Awesomely crisp patties full of sweetly sweated leeks are wrapped in warm pita and topped with a quick pickled cabbage, spicy and sour with preserved lemon and harissa. The sandwich is finished with creamy labne, tart sumac, and bright leaves of fresh mint and slices of cucumber. This sandwich has it all going on—salty, sour, spicy, and totally satisfying.
What Worked: We're loving the contrast of crisp oniony leek patties with the sharp, pickled cabbage. Topped off with a dollop of creamy labne and a few mint leaves, this sandwich is a winner.
What Didn't: All's clear.
Suggested Tweaks: If you're looking for a bit more heat, feel free to garnish the sandwiches with a swipe of harissa.

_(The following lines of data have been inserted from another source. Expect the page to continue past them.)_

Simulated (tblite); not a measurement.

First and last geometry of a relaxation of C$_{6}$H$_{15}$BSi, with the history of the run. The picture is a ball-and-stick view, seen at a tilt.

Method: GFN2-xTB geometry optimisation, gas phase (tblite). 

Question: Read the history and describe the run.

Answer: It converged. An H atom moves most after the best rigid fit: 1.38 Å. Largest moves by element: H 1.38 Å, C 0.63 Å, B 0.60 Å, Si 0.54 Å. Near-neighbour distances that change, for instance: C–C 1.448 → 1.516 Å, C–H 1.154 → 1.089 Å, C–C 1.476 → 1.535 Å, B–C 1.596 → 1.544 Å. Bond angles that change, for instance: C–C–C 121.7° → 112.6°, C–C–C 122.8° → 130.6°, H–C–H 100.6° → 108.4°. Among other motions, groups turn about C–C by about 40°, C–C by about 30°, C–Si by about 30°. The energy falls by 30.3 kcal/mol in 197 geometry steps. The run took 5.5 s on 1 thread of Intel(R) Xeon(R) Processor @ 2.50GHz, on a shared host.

- Yield:makes 4 sandwiches
- Active time: 30 minutes
- Total time:2 hours 30 minutes
- For the Spicy Cabbage:
- 2 cups finely shredded red cabbage
- 1⁄2 teaspoon kosher salt
- 1⁄4 cup white vinegar
- Half a preserved lemon, finely chopped
- 2 teaspoons harissa or Thai-style chile sauce (such as sriracha)
- For the Leek Patties:
- 2 large leeks, white and light green parts only (about 12 ounces)
- 2 tablespoons extra-virgin olive oil
- 3⁄4 teaspoon kosher salt
- 4 large eggs, beaten
- 1⁄2 cup bread crumbs (preferably homemade)
- 1⁄2 teaspoon ground cumin
- 1⁄4 teaspoon Aleppo pepper or cayenne
- Pinch of ground cinnamon
- Vegetable oil, for shallow frying
- Flaky sea salt (such as Maldon)
- To finish the sandwiches:
- 4 pita breads, lightly toasted or grilled
- 20 thin half-moons of cucumber
- 1⁄2 cup thick Greek yogurt or labneh
- Ground sumac
- A handful fresh mint or cilantro leaves, torn
For the Spicy Cabbage: Thoroughly toss together the cabbage, salt, vinegar, preserved lemon, and harissa. Cover and refrigerate for at least 2 hours, or up to 24 hours. Allow to return to room temperature before serving.
For the Leek Patties: For the leek patties: Cut the leeks in half lengthwise and then into 1⁄4-inch-wide half-moons. Wash in 3 changes of water and dry thoroughly (a salad spinner works well for this).
Heat the olive oil in a large skillet over medium-high heat. Add the leeks and sauté until tender and starting to shrivel, about 5 minutes. Transfer to a mixing bowl. (You can use the same skillet to fry the leek patties in a moment.)
Thoroughly mix the leeks, salt, eggs, bread crumbs, cumin, Aleppo pepper, and cinnamon.
Heat about 1⁄8 inch vegetable oil in the skillet over medium-high heat. When the oil is shimmering, drop in 1⁄4 cup leek batter with a measuring cup and use the back of the cup to smooth the patty into a circle about 4 inches in diameter. Repeat with remaining batter, making 8 patties total (fry them in two batches if necessary, adding a bit more oil as needed). Fry each patty until golden brown, about 3 minutes per side. Transfer to paper towels and season with flaky sea salt.
To finish the sandwiches: Place 2 leek patties on a pita. Top with a handful of the spicy cabbage, 5 cucumber slices, and 2 tablespoons Greek yogurt. Sprinkle a little sumac on the yogurt and scatter a few mint leaves over the whole sandwich. Repeat with remaining ingredients. Fold the pita over to eat as a sandwich. Serve immediately.